WASHINGTON — The Railway Supply Institute, the trade group representing the companies that build and lease freight cars, today asked federal regulators to take action that would prevent the North American boxcar fleet from hurtling over a looming retirement cliff.
The problem: Boxcars are being scrapped at a faster rate than they are being built. The trend is expected to accelerate, with 22% of the current boxcar fleet set to age out by 2030, which would create a shortage of boxcars and shift freight to trucks.
The culprit, RSI says, is the 1994 car-hire Arbitration Rule, which keeps boxcar leasing rates artificially low and therefore reduces incentives for new construction. The default rate, as low as 17 cents per hour for a boxcar that costs more than $150,000 to build, has been stagnant for decades.
“America is plunging toward a boxcar cliff as many cars are hitting their 50-year expiration date and not being replaced because the Arbitration Rule suppresses boxcar rates far below competitive levels,” RSI President Patty Long said in a statement. “The current car hire system discourages investment in this integral component of our rail transportation fleet, with boxcars providing efficient shipping for crucial American commodities. We can’t afford to fall off the boxcar cliff. Reform is needed now.”
In a filing today, RSI has asked the Surface Transportation Board to review the Arbitration Rule. After receiving comments on RSI’s petition, the board will determine whether to reopen the Interstate Commerce Commission’s Arbitration Rule decision and solicit comments on whether to condition or terminate the approval.
The Arbitration Rule includes a provision allowing the Association of American Railroads’ Equipment Assets Committee to consider and vote on amendments to the rule. TTX, which is owned by the Class I railroads, is exempt from the Arbitration Rule.
The AAR panel has no incentive to revise the Arbitration Rule, RSI says, because changes would allow investors in railroad boxcars to compete on relatively equal footing with TTX.
RSI in 2019 proposed changes to the Arbitration Rule, but the Equipment Assets Committee rejected the measure.
Not everyone agrees a boxcar shortage is looming.
TTX says the ratio of fleet size to loads has remained the same due to declines in the number of boxcars and boxcar loads, and therefore no rule changes are necessary.

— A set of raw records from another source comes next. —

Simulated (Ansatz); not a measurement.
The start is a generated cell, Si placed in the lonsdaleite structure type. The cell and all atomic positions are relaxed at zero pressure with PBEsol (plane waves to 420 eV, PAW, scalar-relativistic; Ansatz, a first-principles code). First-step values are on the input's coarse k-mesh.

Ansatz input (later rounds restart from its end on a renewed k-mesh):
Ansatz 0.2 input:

High-capacity boxcars are replacing old, lower-capacity cars, meaning that the industry does not have to replace retiring cars on a one-for-one basis, TTX says.
In the past two decades, boxcar loads have declined by 44%, according to RSI, while the fleet has shrunk by 39% since 2008.
Recall a major class 1 rail carrier “sales executive” referring to interchanged, short line boxcar business as “loose car” railroading. If the “sales folks” felt that way, guess what the operating team felt!
Handling boxcars costs money, which in turn increases ORs. Ancora was very clear they wanted to jettison high cost rail traffic, e.g., single car shipments. That does not look good for the boxcar user as Mr. Sutherland notes.
Ancora also wants to eliminate low margin shipments such as intermodal. That throws ice onto Mr. Saunders’. idea.
An old SP Conductor once groused that there was a tried and true method of getting freight over Donner Pass after Ed Moyer started pulling up track, “Wagon Trains!” (Ed Moyers was EHH’s mentor at IC.)
Sounds like the traditional boxcar needs a modern update. I am surprised they haven’t moved to a single door, roller floor design like airlines use in their freight fleets.
Then you can use a standard freight container size that allows micro-mixing of freight in a single secured boxcar. This also allows for robotic loading and unloading using a roller ramp. Bar code scanning the containers allow automation in routing at the yard to its dray.
I would think that the days that InBev Budweiser or Miller Coors would load up boxes of canned beer in a old boxcar, just to have yard thieves snag them in the middle of the night is over.
I blame the irresponsible, reckless class I’s. Many shippers still prefer the 50 foot box (multi-plate) as they refuse to pay the cost of transitioning to larger bay doors. I feel terrible for the short lines who know how to fill box cars and other loads. They are at the whims of the clueless Class I’s and associated numb-skull, activist owners.
Why don’t they just take all the excess containers around, cut doors in the sides and farm them out to companies that would load to destination on a schedule and they could put the containers in spine cars and problem solved. Most people who need a boxcar, outside of paper mills, grain mills and some other miscellaneous bulk products, hardly ever have a full load so combining loads for a discount to a certain break point to offset the slightly lower delivery times could be a way of using up all the stray containers covering the country side and back alleys around cities, as well as making these loads more enticing to the railroads to move…
The high volume boxcars are indeed more efficient, but only if the shipper has enough product going to a single destination to actually use them to advantage. Consider that containers often hold not much more than a more traditional sized boxcar and are very popular, simply because they can go their separate ways.
I feel a major reason boxcar loads are decreasing is that the big railroads are doing their best to discourage them. Handling that type of business requires a little more management effort and they have become lazy. Consider how many short lines have been able to increase business by simply trying, even if those efforts can get sabotaged as soon as the traffic reaches the Class 1 in interchange.
Well said. I agree.
The only reason boxcar loads are decreasing is because railroads don’t know how to handle traffic in boxcars, nor do they have the proper size to price metrics. It’s 2024, all new boxcars should be 63 – 67 foot high cubes, no exceptions. Cubic capacity should be at least twice that of a 53 OTR trailer, so you could ship two loads for one at…cost wise I’d say 1.5 times the price of one OTR move. The other problems is receivers and shippers are not being served directly by rail anymore so you have to involve transloading facilities, adding in extra costs. That’s just pore decision making though on the part of manufacturers, warehouses and retailers.